Under constant-volume conditions, the heat of combustion of glucose \(\left(\mathrm{C}_{6} \mathrm{H}_{12} \mathrm{O}_{6}\right)\) is \(15.57 \mathrm{~kJ} / \mathrm{g}\). A 3.500 -g sample of glucose is burned in a bomb calorimeter. The temperature of the calorimeter increased from \(20.94^{\circ} \mathrm{C}\) to \(24.72^{\circ} \mathrm{C}\). (a) What is the total heat capacity of the calorimeter? (b) If the size of the glucose sample had been exactly twice as large, what would the temperature change of the calorimeter have been?

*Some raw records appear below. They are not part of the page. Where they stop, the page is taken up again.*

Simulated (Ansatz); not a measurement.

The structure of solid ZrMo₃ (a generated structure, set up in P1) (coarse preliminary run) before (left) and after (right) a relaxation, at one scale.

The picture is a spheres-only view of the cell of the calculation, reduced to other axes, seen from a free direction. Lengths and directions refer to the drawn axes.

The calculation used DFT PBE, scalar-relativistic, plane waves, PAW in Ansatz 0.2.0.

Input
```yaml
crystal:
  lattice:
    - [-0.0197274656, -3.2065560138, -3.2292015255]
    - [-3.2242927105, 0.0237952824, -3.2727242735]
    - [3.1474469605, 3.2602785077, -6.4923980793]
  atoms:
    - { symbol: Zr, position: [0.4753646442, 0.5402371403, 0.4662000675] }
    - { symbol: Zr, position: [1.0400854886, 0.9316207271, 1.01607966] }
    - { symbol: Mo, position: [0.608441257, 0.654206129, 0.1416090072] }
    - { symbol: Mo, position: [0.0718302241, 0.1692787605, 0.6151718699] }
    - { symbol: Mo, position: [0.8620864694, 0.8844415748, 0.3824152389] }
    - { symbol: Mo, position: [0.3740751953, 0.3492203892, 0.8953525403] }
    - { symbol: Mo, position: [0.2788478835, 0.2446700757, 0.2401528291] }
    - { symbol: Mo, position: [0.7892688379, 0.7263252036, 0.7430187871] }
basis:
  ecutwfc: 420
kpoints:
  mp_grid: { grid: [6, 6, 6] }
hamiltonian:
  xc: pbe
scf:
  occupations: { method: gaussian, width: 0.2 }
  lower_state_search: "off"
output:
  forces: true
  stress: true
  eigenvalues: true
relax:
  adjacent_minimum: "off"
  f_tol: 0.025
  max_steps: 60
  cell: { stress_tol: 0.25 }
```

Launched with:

To find the total heat released, multiply the heat of combustion of glucose by the mass of the glucose sample: \[q = m(\text{glucose}) \cdot \Delta H_c(\text{glucose})\] Plug in the given values for the mass of glucose and heat of combustion: \[q = (3.500 \; \text{g})\left(15.57 \; \frac{\text{kJ}}{\text{g}}\right)\] Now, convert the heat released to J by multiplying by 1,000 J/kJ: \[q = (3.500 \cdot 15.57 \cdot 1,000) \; \text{J}\] Calculate the value of q: \[q = 54,495 \; \text{J}\]

Using the formula: \[q = C\Delta T\] We can solve for the heat capacity of the calorimeter (C), where q is the heat released, and ΔT is the change in temperature: \[C = \frac{q}{\Delta T}\] Calculate the change in temperature using the given initial and final temperatures: \[\Delta T = T_{final} - T_{initial} = 24.72 - 20.94 = 3.78 \; \text{°C}\] Now plug in the values of q and ΔT: \[C = \frac{54,495}{3.78}\] Calculate the heat capacity C: \[C = 14,403.17 \; \frac{\text{J}}{\text{°C}}\]

Now, let's determine the temperature change for twice the mass of the glucose sample. First, find the heat released by twice the mass of glucose: \[q' = 2 \cdot (3.500 \; \text{g}) \cdot (15.57\; \frac{\text{kJ}}{\text{g}}) \cdot 1,000\; J\] Calculate q': \[q' = 108,990 \; \text{J}\] With q' and the heat capacity of the calorimeter known, we can find the new temperature change for the calorimeter: \[\Delta T' = \frac{q'}{C}\] Plug in the values of q' and C: \[\Delta T' = \frac{108,990}{14,403.17}\] Calculate the new temperature change ΔT': \[\Delta T' = 7.56 \; \text{°C}\] So, if the size of the glucose sample had been exactly twice as large, the temperature change of the calorimeter would have been 7.56°C.